Model Routing for SWE Agents (CMU LTI)
This was my first major empirical or applied ML project, and I had a really great time living and learning in Pittsburgh. I'm grateful to Prof. Graham Neubig and Apurva Gandhi (PhD student at LTI) for their mentorship and guidance, and to everyone in the lab and the CMU community more broadly for making this such a rich learning experience.

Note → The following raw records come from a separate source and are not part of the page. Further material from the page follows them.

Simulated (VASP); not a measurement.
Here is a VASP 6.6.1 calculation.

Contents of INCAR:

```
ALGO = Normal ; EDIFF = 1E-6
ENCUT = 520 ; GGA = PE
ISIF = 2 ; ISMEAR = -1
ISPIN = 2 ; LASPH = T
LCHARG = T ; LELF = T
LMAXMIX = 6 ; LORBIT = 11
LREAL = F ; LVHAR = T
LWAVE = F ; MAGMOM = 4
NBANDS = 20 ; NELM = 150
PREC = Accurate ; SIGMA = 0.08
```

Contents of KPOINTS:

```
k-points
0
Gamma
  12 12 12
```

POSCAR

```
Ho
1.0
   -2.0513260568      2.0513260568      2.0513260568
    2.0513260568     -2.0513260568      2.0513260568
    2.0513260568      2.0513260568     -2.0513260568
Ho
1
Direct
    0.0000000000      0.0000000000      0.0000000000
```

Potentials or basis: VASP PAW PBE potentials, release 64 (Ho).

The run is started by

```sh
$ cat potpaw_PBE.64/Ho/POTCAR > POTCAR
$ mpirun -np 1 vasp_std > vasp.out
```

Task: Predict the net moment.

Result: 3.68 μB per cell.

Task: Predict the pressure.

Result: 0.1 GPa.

Coming from a mostly theoretical ML background, this project was eye-opening in terms of what intuitions transferred over and, perhaps more importantly, what things I thought about a lot in theory that didn't seem to matter as much in practice. For instance, I did a lot of work on sample complexity bounds in my theoretical projects, but for this project at least, that wasn't really a concern—you just took as much data as you possibly could. It was a valuable reminder that the right level of theoretical rigor depends on the problem at hand.
Abstract
We study whether a learned router over a pool of language models with different cost-performance tradeoffs can reduce software engineering agent cost while preserving performance. We frame this as learning a value function over partial SWE trajectories, with model choice as the action, using a simple RL framework (advantage-weighted regression).
An interesting observationwas the phenomenon of implicit collaboration: individual models were unaware they were part of a team, but the router mediated coordination where specialized models often collectively outperformed any single model. This raises questions about when multi-agent setups outperform individuals and how theory-guided models of collaboration could help design such systems.